204.We acknowledge that the regulator would need to carefully design and implement the rules on joint audits to ensure that challenger firms are afforded the opportunity to gain experience from working on the complex aspects of a big audit. The FRC told us that it could produce a feasibility report for the CMA to explore these sorts of issues.377 We agree, as we argue below, that a market cap would allow challengers to develop a fee base from the less challenging FTSE 100 and 250 audits. However, if challengers were unable to carry out the bigger audits, they would be excluded from higher audit revenues, and so the dominance of the Big Four would remain. The argument that challenger firms cannot deliver complex audits because they have not carried them out in the past is circular, and in fact makes the argument for joint audits to break that circle.378 Otherwise, without developing more capacity in the upper reaches of the FTSE 100 we will continue to have minimal choice, an absence of competitive pressures to drive quality and continuing concerns about the impact that a Big Four failure might have.
205.We share the reservations of many about the utility and impact of joint audits but believe that they have a role to play in increasing the resilience of the market in the medium term. We recommend that joint audits should be piloted in the upper reaches of the FTSE 100 in conjunction with our preferred option of a market cap for the rest of the FTSE 350, which is discussed below. Such audits should include a Big Four and a challenger firm; it should not include two Big Four firms. The new regulator should recommend joint audits where it believes challengers have not yet developed the resources and skills to take on the most complex audits alone but where, working alongside a Big Four firm, they would not affect audit quality. The regulator should monitor the quality of these pilots carefully and draw lessons from them to inform debates on which mechanisms are the most likely to increase competition and choice without damaging quality. Finally, we recommend that if unlimited liability is a significant deterrent to the challenger firms auditing the largest and most complex companies, the CMA should consider how to remove this barrier.
206.The CMA argued that in the case of banks, joint audits might be carried out by two Big Four auditors, owing to their complexity and size. We did not specifically consider the auditing of banks but recognise the case for treating them as a special category in view of the dire consequences of their failure.379 On this basis, further consideration is warranted and might include several options. For example, bank audits could be peer reviewed by the new regulator, the Audit, Reporting and Governance Authority (ARGA).380 Alternatively, ARGA could carry out enhanced audit quality reviews (AQRs), or real-time inspections of bank audits. Others have suggested that there should be a statutory auditor for the financial whole financial sector.381 We believe that the Government, perhaps with ARGA and the Prudential Regulation Authority, should explore this further. We recommend that because of their strategic importance the Government should examine the auditing of banks to explore whether additional safeguards are required in this sector.
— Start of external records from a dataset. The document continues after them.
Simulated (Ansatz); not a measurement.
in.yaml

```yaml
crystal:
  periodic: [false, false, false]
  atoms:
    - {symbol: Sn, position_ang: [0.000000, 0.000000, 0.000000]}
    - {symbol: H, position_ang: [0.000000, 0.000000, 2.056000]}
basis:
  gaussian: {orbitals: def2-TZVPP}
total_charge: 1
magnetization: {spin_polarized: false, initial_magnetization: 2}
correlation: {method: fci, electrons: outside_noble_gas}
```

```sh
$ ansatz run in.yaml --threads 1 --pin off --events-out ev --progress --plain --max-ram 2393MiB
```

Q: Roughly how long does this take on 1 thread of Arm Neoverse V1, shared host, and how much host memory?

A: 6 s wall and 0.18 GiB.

207.The CMA’s Update paper proposed a market cap as a potential alternative to its preferred mandatory joint audit remedy. The aim of a market cap would be similar to those for joint audits, namely to help challenger firms compete with the Big Four, thereby increasing choice, competition and resilience. The underlying principle of the cap would be to temporarily shield challenger firms from competition with the Big Four, so that they could achieve greater scale and experience and in the longer term become more effective competitors for the audit of large companies.382 Though the CMA argued that a market cap could be imposed on audits of all Public Interest Entities (PIEs), it thought that they should be applied to FTSE 350 companies in the first instance. They noted that it would also be possible to impose multiple caps on various segments of the market, based on company size or on the industry in which they operated.383 The CMA thought that a market cap was more likely than joint audits to lead to short-term risks to quality and competition.384
208.We found that there was more support for a market cap than for joint audits,385 most notably amongst the Big Four.386 KPMG, Deloitte and PwC told us that they could envisage a transitional market cap delivering 75 audits in the FTSE 350 in the near term.387 Many of the challenger firms also supported a market cap,388 and several supported it being used in conjunction with either joint, or shared audits,389 though Mazars preferred joints audits over a market cap.390 Several challenger firms told us that if a market cap was introduced they were already in a position to take up some FTSE 350 audits, if not the bigger companies in the FTSE 100.391 Michael Izza also favoured a segmented market cap, and one which ensured that Challenger firms were given a proportion of audits across the FTSE 350. Several investors also supported the use of a market cap if it was introduced progressively and with safeguards.392
209.However, opponents and proponents raised several concerns about their implementation, including:
210.The introduction of a market cap would be novel. However, there is a general acceptance that the current level of market concentration is unhealthy and needs to be addressed. As noted in our introduction, previous attempts at addressing this have not succeeded. We therefore believe that a market cap should be introduced.
211.We agree that a market cap must not lead to a deterioration in audit quality and we believe that this can be avoided if the cap is implemented and monitored carefully by the regulator and if, initially at least, joint audits were used only for the most complex audits, as recommended above. Avoiding the ‘cherry picking’ of the most lucrative clients by the Big Four is key. If this is not addressed, it is questionable whether the divide between the Big Four and the challengers will narrow, or if the challengers can build the revenue streams required to develop their capability and capacity to bid for more FTSE 350 audits. We therefore believe that a segmented market cap, offering a percentage of audits across both the FTSE 100 and FTSE 250, alongside piloted joint audits for more complex audits, will ensure that challenger firms can build up both their revenue base and their experience of delivering the full range of audits.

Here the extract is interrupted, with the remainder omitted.